Mooncup Ltd is a Brighton based business that manufactures and distributes the Mooncup menstrual cup, and currently employs eight women. The Mooncup team believe that reusable sanitary protection has the potential to greatly improve women's experience of menstruation as well as reducing the environmental damage caused by the manufacture and disposal of throwaway products. Mooncup Ltd is guided by environmentally and people friendly business practices.
The Mooncup is available worldwide, both online and through retail outlets: it is the European market leading product of its type, and sales continue to grow on a year‐by‐year basis. Euromonitor forecasts retail sales of all sanitary protection items for 2010 as worth £318.4 million, and the total UK retail sales value of reusable sanitary protection is estimated currently at £1.5 million pa. Mooncup’s improved knowledge of the sanitary protection market and the associated optimisation and utilisation of routes to market and promotion is expected to lead to an increase in the company’s share of the market and the overall growth of the market share taken by reusables, This will be further enhanced through the improved understanding of consumer expectations and behaviour developed during the project. As wel as commercial impact, this KTP will have impact in sustainable product development, in a sector where waste management estimates related to disposal of sanitary protection products (incineration, landfill dumping or flushing out to sea) are based on an approximate usage of a total of 17,000 sanitary products by each menstruating woman in the UK (Women’s Environmental Network).

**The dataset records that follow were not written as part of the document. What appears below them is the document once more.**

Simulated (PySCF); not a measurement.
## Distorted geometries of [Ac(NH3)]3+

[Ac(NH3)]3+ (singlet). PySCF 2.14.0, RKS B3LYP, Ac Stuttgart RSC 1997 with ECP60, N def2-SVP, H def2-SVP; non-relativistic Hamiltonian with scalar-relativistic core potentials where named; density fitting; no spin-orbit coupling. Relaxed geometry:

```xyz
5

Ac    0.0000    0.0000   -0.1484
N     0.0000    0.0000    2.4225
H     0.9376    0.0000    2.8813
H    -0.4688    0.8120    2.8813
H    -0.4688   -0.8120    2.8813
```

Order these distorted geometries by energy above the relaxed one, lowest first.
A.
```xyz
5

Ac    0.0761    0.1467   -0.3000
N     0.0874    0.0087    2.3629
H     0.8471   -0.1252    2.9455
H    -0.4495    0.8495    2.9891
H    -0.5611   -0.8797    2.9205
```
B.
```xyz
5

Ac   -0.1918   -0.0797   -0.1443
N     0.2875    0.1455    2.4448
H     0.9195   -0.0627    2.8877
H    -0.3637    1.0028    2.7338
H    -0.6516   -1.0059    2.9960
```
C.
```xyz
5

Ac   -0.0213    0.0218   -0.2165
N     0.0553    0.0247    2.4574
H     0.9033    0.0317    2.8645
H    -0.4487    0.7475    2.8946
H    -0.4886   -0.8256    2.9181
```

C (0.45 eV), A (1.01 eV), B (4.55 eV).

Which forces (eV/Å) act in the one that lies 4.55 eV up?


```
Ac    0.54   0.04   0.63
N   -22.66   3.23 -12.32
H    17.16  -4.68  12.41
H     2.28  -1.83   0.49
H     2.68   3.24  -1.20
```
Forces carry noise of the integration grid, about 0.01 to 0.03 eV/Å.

This project will enable a KTP Associate to play a major role in a strategic collaborative project between University of Brighton and Mooncup Ltd to develop and embed a formal new product development process within the business, from market analysis to product realisation, manufacture and delivery to market. The Associate, who will be appointed at the end of 2009, will be encouraged to enrol as a research degree student at the university. Project outcomes will include journal publications and conference papers, beginning with presentation of the project by Catherine Harper at the International Federation of Fashion and Technology Institutes conference on Fashion: Sustainability and Creativity (FuJen Catholic University, Taiwan, 2010).